Stellar Classification - SDSS17

Posted Feb 23, 2024

Stellar Preview

By 18 min read

Stellar Classification - SDSS17

Since I was a child, one of the topics I’ve always been fascinated by is space. The vastness of the universe, the mysteries of the galaxies, and the beauty of the night sky has always kept my curiosity. In the world of astronomy, one of the fundamental tasks is the classification of celestial objects, and the “Stellar Classification Dataset - SDSS17” provides an exciting opportunity to explore and understand the spectral characteristics of Stars, Galaxies, and Quasars. This dataset, based on observations from the Sloan Digital Sky Survey, contains a lot of information that açllow us to classify these objects and delve into the wonders of our cosmos. Let’s embark on this astronomical journey and analyze this dataset.

Metadata Dataset

Context - SDSS17

The Sloan Digital Sky Survey (SDSS), often referred to simply as SDSS, stands as a monumental achievement in the field of astronomy, a pioneer in unlocking the secrets of our vast cosmos. This multi-spectral imaging and spectroscopic redshift survey is conducted using a dedicated 2.5-meter wide-angle optical telescope located at the Apache Point Observatory in New Mexico, United States. Since its inception in the year 2000, SDSS has fundamentally transformed our understanding of the universe.

At its core, SDSS was built upon groundbreaking instrumentation and data processing techniques. It utilized a multi-filter/multi-array scanning CCD camera to efficiently capture high-quality images of the night sky. These images were complemented by a multi-object/multi-fiber spectrograph capable of simultaneously obtaining spectra from numerous celestial objects.
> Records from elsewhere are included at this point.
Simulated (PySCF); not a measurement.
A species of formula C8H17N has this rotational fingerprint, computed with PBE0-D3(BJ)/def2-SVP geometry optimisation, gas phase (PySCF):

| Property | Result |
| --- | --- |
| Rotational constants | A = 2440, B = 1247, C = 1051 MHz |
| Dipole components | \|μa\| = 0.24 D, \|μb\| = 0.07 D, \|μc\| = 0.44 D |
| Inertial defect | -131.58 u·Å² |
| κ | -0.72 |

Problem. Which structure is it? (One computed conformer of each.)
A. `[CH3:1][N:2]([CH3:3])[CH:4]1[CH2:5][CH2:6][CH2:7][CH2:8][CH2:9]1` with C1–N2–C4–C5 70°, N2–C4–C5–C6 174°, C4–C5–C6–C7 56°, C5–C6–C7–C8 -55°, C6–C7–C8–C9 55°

One of the project’s significant challenges was dealing with the unprecedented volume of data generated nightly by the telescope and instruments. This data was eventually processed, leading to the creation of extensive astronomical object catalogs, available for digital querying. SDSS played a pivotal role in advancing massive database storage and accessibility technologies, making its data widely accessible over the internet—a concept relatively novel at the time.

The imaging camera collects photometric imaging data using an array of 30 SITe/Tektronix 2048 by 2048 pixel CCDs arranged in six columns of five CCDs each, aligned with the pixel columns of the CCDs themselves. SDSS r, i, u, z, and g filters cover the respective rows of the array, in that order. The survey operates the instrument in a drift scan mode: the camera slowly reads the CCDs as the data is being collected, while the telescope moves along great circles on the sky so that images of objects move along the columns of the CCDs at the same rate the CCDs are being read.

Content - SDSS17

The dataset comprises 100,000 observations of celestial objects captured by the Sloan Digital Sky Survey (SDSS). Each observation is characterized by 17 feature columns and 1 class column, which categorizes the object as either a star, galaxy, or quasar.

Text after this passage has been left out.